Tuesday, November 30, 2010

Flashcards: 21 Century Style


In a few minutes I'm leaving to catch the bus for the airport.   But before I go I thought I'd point out the intersection of modern technology and my best intentions for reviewing Italian while I'm away - without the books or the big dictionary.

 I have an Ipod Touch.  Most everybody else I know has one of those fancy Blackberry phones or an Ipad.  Yesterday I downloaded the 24/7 Tutor for free.  It's got quizzes and games and an audio component for words that are hard to pronounce.

Wednesday, November 24, 2010

The Game of Cheap

A few months after I fell in love with Michele I decided to quit my job.  My timing was based on two important factors:  My "fidanzato" was a night person and I could not show up for normal American business hours with a clear head.   But more importantly I'd met someone who could teach me how to be happy without spending a lot of money, an area in which Southern Italians have a great deal of expertise.

Last summer we toured the most famous spots around Cinque Terre on the Italian Riviera, an area that attracts tourists from all over the world.  We were staying at a friend's house in Camogli and could use the kitchen, but every day we'd take the train to yet another charming town by the sea:  Portofino, Santa Margherita Ligure, or Riomaggiore at the end of the Cinque Terre walking path.  That's when we adapted The Game of Cheap (which is the normal way we live) to find the best places to eat.


The Rules

1.  Great food.
2.  Charming location. 
3.  A ridiculously low price.  
4.  Table service.
5.  Preferably with a tablecloth.

After a little bit of practice, we got to be pretty good at spotting bargains at lunchtime. The secret was to get away from the sea and off the main streets.  Normally these places aren't the ones with outdoor seating on the piazza.  The common denominator of our best "finds" was a hand-lettered sign with very little English.

The fancy menu at the top was in Santa Margherita, known for its handmade lace and a harbor full of yachts.  This restaurant offered a meat choice for 13 Euro (about $18) or a fish choice for 17 Euro.  That included the primo (pasta course), secondo (meat or fish with vegetable side dish), water, wine, and coffee.  The food was fantastic.  We had to wait for a table and nobody spoke English.  Even though we were stuffed afterward, we couldn't resist dessert from an incredible bakery down the street with the most beautiful display window we'd ever seen..

The second menu was in Genova, Christopher Columbus' hometown.  In the middle of the maze of alleys in the oldest part of of the city we found this gem for 10 Euros each, all inclusive:  3 choices for primo, 3 choices for secondo, wine and water.  Once again, the food was amazing and we were the only tourists there.

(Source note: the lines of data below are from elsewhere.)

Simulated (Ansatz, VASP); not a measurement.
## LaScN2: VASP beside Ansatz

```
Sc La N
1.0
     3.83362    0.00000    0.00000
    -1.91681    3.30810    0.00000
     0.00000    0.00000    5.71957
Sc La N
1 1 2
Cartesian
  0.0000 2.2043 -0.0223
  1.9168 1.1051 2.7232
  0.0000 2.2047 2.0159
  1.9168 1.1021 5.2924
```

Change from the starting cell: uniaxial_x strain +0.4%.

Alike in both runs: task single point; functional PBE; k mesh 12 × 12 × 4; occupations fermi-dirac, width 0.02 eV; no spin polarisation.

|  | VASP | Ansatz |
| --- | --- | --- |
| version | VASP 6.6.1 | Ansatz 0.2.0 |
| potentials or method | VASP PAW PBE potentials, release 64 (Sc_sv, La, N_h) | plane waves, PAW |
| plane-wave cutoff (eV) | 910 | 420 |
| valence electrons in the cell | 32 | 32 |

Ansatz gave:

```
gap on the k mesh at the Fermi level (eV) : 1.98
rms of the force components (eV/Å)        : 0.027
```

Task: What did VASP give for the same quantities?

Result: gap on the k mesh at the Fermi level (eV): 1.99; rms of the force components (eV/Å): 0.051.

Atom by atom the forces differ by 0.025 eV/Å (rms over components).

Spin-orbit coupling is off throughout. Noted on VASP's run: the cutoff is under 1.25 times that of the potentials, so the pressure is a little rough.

Of course, pizza is always a good alternative for a lost-cost meal.  But most pizzerias don't fire up the oven until they open for dinner in the evening.  If you're scouting around at lunch, make sure you find a place like this restaurant where the pizzeria is "aperta anche a mezzogiorno" (also open at noon).

Outstanding food is not difficult to find in a country known for excellent cuisine.  But the sport lies in the ability to ferret out memorable culinary experiences without wincing when you open the Visa bill after you arrive home.  Once you get the hang of it, it's hard to lose in The Game of Cheap.

Tuesday, November 16, 2010

36 Hours in Rome

 It's rainy and cold in the Midwest, time to do a little armchair traveling and add to the list of not-to-be-missed places for the next time you're in Italy.

I love this six-minute video from last month's New York Times, 36 Hours in Rome.  It's always fun to see places I've been before, but after six or seven visits to the Eternal City I was surprised by all of the new ideas  (like the contemporary art museum designed by the same architect who did our building in Cincinnati!!!  I can't wait.).  There are lots of interviews with native speakers sprinkled throughout the piece and if you close your eyes you'll almost feel like you're really there, especially if you don't read the English subtitles.  How's that listening comprehension coming along?

Buon Viaggio a Tutti.


Monday, November 8, 2010

Italian Wine of the Month by Marty Piazza

The Wines of Le Marche

One of the most beautiful regions of Italy is Le Marche. Located to the east of Umbria, it is as beautiful as Tuscany but with fewer tourists and lower prices. These lower prices also apply to the wonderful wines of this little known region.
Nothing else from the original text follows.